Quote:
Originally Posted by Hitch
Okay. That wouldn't be one of ours (our production I mean) but it's entirely possible that I have files like that, from other designers that we used for export to ePUB or HTML and subsequent conversion. I will take a look. I mean, to be clear--I know we have had those, but I don't know if I still have one in-house that would be available to Borkify for you. I'll check.
|
I just PMed KevinH 3 of my examples.
2 InDesign EPUBs -> Merged -> Calibre EPUB->EPUB conversion.
This is where you can see 1 CSS file per chapter + overlapping class names:
Spoiler:
CSS #1:
Code:
p.ParaOverride-1 {
margin-bottom:0px;
}
p.ParaOverride-2 {
margin-top:1px;
text-indent:18px;
}
p.ParaOverride-3 {
text-indent:14px;
}
p.ParaOverride-4 {
text-indent:18px;
}
span.CharOverride-1 {
font-size:1.454em;
}
span.CharOverride-2 {
font-size:1.091em;
}
span.CharOverride-3 {
font-size:58%;
vertical-align:super;
}
CSS #2:
Code:
p.ParaOverride-1 {
text-align:center;
}
p.ParaOverride-2 {
margin-top:0px;
text-align:center;
text-indent:0px;
}
p.ParaOverride-3 {
text-align:center;
text-indent:0px;
}
p.ParaOverride-4 {
margin-top:2px;
text-align:center;
text-indent:0px;
}
span.CharOverride-1 {
font-family:"Myriad Pro Semibold", sans-serif;
font-size:1.801em;
font-style:normal;
font-weight:normal;
}
span.CharOverride-2 {
font-family:"Minion Pro Medium";
font-size:0.909em;
font-style:normal;
font-weight:normal;
}
span.CharOverride-3 {
font-family:"Myriad Pro Semibold", sans-serif;
font-style:normal;
font-weight:normal;
}
1 Word -> HTML -> Calibre EPUB->EPUB conversion.
This is where you can see a typical CSS mess:
Quote:
Originally Posted by KevinH
I am looking for an epub created from InDesign that uses individual stylesheets (one per chapter) with many chapters (many stylesheets) that I can use to test some ideas for techniques to merge the large number of stylesheets down into a small hand full of stylesheets and in the process remap styles if possible.
|
InDesign's EPUB export actually only outputs a single CSS file.

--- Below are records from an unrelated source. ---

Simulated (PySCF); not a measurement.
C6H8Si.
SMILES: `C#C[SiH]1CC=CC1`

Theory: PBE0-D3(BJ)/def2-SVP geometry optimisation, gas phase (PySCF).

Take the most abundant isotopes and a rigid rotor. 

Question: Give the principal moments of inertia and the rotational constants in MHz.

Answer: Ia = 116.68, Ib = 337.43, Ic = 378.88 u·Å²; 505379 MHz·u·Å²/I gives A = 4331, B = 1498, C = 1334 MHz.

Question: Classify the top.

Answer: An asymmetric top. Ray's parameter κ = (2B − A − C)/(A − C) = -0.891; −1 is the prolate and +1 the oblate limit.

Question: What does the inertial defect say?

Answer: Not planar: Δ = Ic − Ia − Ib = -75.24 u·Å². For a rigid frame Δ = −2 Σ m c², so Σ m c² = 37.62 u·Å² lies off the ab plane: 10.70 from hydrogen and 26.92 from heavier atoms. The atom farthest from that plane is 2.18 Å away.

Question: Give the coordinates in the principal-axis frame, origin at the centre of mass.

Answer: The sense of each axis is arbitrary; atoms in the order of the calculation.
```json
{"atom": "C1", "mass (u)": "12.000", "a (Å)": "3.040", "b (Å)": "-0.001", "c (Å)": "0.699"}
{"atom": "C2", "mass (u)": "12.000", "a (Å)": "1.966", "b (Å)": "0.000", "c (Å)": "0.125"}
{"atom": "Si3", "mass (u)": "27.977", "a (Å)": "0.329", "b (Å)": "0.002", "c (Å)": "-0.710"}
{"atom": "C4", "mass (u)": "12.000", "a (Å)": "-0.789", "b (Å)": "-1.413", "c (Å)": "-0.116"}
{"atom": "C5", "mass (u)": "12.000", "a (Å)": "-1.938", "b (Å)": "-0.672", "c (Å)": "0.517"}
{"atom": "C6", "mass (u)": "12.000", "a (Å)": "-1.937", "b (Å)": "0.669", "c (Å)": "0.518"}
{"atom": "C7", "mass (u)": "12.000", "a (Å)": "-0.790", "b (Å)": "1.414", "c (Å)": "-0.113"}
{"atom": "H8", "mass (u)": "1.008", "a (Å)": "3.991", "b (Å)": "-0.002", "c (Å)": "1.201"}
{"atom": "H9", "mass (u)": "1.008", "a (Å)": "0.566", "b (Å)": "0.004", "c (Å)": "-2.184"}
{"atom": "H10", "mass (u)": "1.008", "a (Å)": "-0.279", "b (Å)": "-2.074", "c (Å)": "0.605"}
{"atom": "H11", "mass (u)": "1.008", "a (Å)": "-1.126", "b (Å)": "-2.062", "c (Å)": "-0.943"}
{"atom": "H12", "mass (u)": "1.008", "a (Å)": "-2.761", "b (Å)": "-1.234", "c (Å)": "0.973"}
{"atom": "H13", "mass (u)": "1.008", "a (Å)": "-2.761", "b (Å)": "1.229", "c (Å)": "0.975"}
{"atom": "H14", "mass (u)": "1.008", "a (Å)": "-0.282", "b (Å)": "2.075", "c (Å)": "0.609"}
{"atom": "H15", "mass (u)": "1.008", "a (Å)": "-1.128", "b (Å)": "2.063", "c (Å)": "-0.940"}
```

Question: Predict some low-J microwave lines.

When designing a print book, one type of workflow is:
- individual "chapter file"s
- then link them together into a single "book file".
(This allows you to easily swap/remove chapters, auto-renumber pages/endnotes, etc.)
In my case though, as a converter, I don't have that single "book file"... I only get the 20 separate "chapter file"s.
So, when I'm exporting, I export each individual chapter -> EPUB... hence the 20 different similar-but-not-quite CSS files.
Mix Direct Formatting and lots of other cruft in there, and you get a giant, conflicting mess on your hands.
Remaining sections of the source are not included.